Increasingly inequality in New Zealand is obviously not just about poverty – it’s also about incredible wealth and luxury for a small and lucky group. Over 64,000 now own more $1m, and there are at least 430 who actually earn over $1m a year. But because so many of the wealthy are now becoming millionaires, a higher criteria seems to be needed to denote those amongst the truly ‘super wealthy’. Rather than being spectators to this rocketing wealth, maybe it's time to let our unease about it turn to anger and change this situation. [Read more below]

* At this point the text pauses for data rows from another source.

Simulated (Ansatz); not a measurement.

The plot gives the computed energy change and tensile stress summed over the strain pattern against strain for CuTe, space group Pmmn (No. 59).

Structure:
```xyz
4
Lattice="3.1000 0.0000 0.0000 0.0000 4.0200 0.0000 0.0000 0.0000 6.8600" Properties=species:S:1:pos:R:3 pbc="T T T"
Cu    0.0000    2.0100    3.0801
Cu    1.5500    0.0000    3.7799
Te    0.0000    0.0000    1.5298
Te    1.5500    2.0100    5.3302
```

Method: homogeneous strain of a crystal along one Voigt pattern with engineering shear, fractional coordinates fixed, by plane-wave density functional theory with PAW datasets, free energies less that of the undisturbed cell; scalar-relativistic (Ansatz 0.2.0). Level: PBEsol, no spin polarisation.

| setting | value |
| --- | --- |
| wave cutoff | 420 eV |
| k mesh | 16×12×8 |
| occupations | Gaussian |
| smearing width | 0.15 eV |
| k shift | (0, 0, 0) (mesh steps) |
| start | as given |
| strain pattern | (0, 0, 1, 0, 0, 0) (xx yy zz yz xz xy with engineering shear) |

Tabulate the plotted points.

According to an article in the Sunday Star Times, The millionaires' club is not so exclusive any more. In this, financial adviser Murray Weatherston is quoted as pronouncing that ‘$1m today is pretty ho-hum’. Also, in the article What price wealth?, we learn that the NBR Rich List has to keep raising the threshold significantly for their list to stop it taking up the whole newspaper.
When the rich list started in December 1986 – near the beginning of Labour’s neoliberal revolution – the NBR could only find 55 worthy individuals for the list, and a mere $6.8m would get you a spot. In 2006, the newspaper had to raise the threshold to $25m, and due to rocketing wealth, next year it’d probably have to be $30m. Last year the list had 187 individuals, and NBR editor-in-chief Nevil Gibson says that ‘We know there will be well over 200 this year’.
Trends in the NBR’s list are backed up by both Statistics NZ and the Inland Revenue Department. As reported in What price wealth?, ‘Statistics NZ figures show that in September 2004 about 64,000 Kiwis were worth $1m and over. Inland Revenue reveals that the number of people with a taxable income of $1m-plus has increased from 250 in 1997 to 430 in 2005.’ That’s a huge leap.
The article gives other details of the burgeoning super-wealthy in NZ. Jeff Matthews from Spicers is quoted as saying, ‘These people are a lot more prevalent now than seven years ago ... without a doubt.’ Some conspicuous consumption trends also give a clue to situation. A high-end luxury car dealer, Independent Prestige, says they’ve sold 76 Bentleys since early 2004, while there’s now about 10 privately owned super-luxury $3.5m Eurocopters in the country.
Property is another sign of this groups’ nature. Many of them are taking over Auckland’s Waiheke Island – including Graeme Hart (estimated fortune of $2.75 billion), Mark Hotchin ($450m), John Spencer ($265m), and lesser rich like Brad Butterworth (the Dodgy skipper) and Peter Leitch (the Dodgy Butcher).
On the mainland, Auckland is experiencing The $1m property surge according to the Herald. Apparently the number of $1m+ properties being brought is skyrocketing – in the first quarter of 2006 there were 149 such sales, yet in 2007 first quarter this was eclipsed by 266 sales – a 78% increase.
In Auckland, the NZ Herald has felt the need to defend the super wealthy, with an editorial entitled Nothing wrong with being rich, which they put forward the usual arguments about businesspeople deserving the rewards for taking risks or working harder. In response to this, John Minto has published a very good opinion piece in The Press - see Policy change needed to end growing inequality of wealth. Minto asks: 'So do the rich work harder than the poor? Setting aside the fact that many of the wealthy don't work at all, the answer is still no.' He then succinctly details just how wealth in created in economies like New Zealand's and thereby refutes the myth that businesspeople are responsible for making their fortunes:
No-one becomes a millionaire by their own work. They get there by employing people to work for them and by paying them less than the value of the work these employees do. The extra value accrues to the ``self-made'' wealth of the individual. The more people employed, the greater the wealth. The role of employers is not a social role to benefit the community but an economic role to benefit shareholders. As soon as difficulties emerge the workers are laid off, have their hours reduced or are tossed aside for a contractor to pick up on lower terms and conditions. Employees are just another resource to be used.
Finally, Minto makes the crucial point that 'everything we see in our houses, streets and cities was made by workers. None of it was made by shareholders, entrepreneurs or the non-working wealthy.' Minto's suggested remedy is that we let our unease about the current 'obscenity' turn to anger and change this situation. I couldn't agree more.